Some people sit and dry-fire their pistol hundreds of times over several hours to "break it in". I've never practiced this. I'd much rather take it to the range and actually fire it with live rounds to "break it in". Still, plenty will say there weapons never suffer from dry firing. More power to you.
 
Dry practice is the key to quality shooting. I wouldn't do dry practice just to break in a gun, but I do a lot of dry practice to work on trigger control.

Without exaggeration I have well over 100,000 dry presses on my carry gun alone. I've got plenty on other guns as well. With guns I use regularly, I do at least 10:1 dry presses to live fire. With the guns I use the most it's closer to 30:1.
 
Unless it is a rimfire or really old you don't need snap caps. In fact snap caps like a zoom can actually leave aluminum shavings after repeated use which is obviously no good for your firearm.
 
I used the A-Zoom in an AK forever. I never thought about how the aluminum wore off.

Funny, I still haven't had a single problem with that AK.
 
Some Centerfire Guns like Kel-Tec PF-9, P32 etc.. should never be dry fired due to their design and U can do serious damage besides the Pin, also certain types like CZ 52, 75. should also never be dry-fired!
 
akdude said:
also certain types like CZ 52, 75. should also never be dry-fired!

The original CZ-75 could be dry-fired. The early CZ-75B, with a single firing pin retention roll pin COULD break that pin (not the firing pin) -- but many folks dry-fired without problems. (I never had a problem with a 75B, but I broke a roll pin quickly with a new CZ-40B, which had the same mechanism. A local hardware store had a compatible roll pen... $.75.)
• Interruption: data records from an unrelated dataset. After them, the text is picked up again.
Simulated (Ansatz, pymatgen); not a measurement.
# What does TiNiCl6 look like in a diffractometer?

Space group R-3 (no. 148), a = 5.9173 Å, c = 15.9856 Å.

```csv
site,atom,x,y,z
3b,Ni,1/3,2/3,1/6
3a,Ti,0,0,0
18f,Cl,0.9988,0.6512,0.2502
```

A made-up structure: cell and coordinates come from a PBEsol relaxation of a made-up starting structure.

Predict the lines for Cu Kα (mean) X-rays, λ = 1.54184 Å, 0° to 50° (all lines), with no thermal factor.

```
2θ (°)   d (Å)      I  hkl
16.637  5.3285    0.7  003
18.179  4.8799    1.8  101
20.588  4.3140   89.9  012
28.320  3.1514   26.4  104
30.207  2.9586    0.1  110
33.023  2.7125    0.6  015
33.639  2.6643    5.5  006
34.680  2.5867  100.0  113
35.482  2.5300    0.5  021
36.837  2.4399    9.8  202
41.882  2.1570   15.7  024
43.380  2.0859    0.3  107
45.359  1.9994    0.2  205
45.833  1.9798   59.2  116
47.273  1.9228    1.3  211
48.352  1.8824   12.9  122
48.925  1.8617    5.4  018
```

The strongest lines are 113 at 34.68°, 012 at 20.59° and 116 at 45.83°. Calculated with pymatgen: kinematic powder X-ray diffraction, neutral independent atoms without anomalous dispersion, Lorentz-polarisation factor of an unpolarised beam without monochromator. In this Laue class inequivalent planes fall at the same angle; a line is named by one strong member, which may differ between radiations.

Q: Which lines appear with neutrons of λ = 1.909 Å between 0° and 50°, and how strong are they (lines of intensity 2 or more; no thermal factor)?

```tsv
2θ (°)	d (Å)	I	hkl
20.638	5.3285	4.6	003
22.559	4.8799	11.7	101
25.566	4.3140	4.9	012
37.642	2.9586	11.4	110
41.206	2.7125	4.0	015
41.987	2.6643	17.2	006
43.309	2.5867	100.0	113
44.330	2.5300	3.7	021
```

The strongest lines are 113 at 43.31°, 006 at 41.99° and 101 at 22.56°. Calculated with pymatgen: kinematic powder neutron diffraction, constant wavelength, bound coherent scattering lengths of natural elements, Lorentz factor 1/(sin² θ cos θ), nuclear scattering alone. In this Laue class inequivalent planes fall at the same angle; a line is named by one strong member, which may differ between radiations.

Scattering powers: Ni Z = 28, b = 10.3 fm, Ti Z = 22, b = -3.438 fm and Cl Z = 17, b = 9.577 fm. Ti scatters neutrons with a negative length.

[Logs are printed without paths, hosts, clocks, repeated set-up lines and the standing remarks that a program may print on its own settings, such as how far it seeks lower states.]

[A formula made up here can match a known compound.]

Later CZ-75Bs and subsequent models based on the same design were upgraded to use a doubled roll pin (a pin within a pin), and its no longer a problem. (I thought I read that CZ went to a solid pin, but haven't seen that claim confirmed.)

The CZ-52 broke firing pins easily, but after-market providers frequently offered upgraded firing pins that were not easily broken.

Many of the .22s that have problems don't always break firing pins, but crater the edge of the chamber (where the .22 rim sets); when cratered, the firing pin can't hit with the rim with full force.
 
I have never used snap caps. Ever. Almost 50 years of shooting. My dry practice isn't what it used to be, but at one time it was on par with Rastoff. No broken firing pins. Ever. This not only applies to S&W, but to Colt, Beretta, Browning, Ruger, SIG, Walther, and whatever else I have used over these many years.

Remember that the S&W paper instruction sheets (the folding ones that were included in the two-piece cardboard boxes back in the 60s and 70s) actually RECOMMENDED dry firing.
 
I've got a new shield with maybe 300 rounds through at most. The tip broke off the striker. I have probably dry fired 1000 times. S&W sent me a new pin and I replaced it. Caused by dry firing? Who knows, but with my 3914 it is snap caps only so far.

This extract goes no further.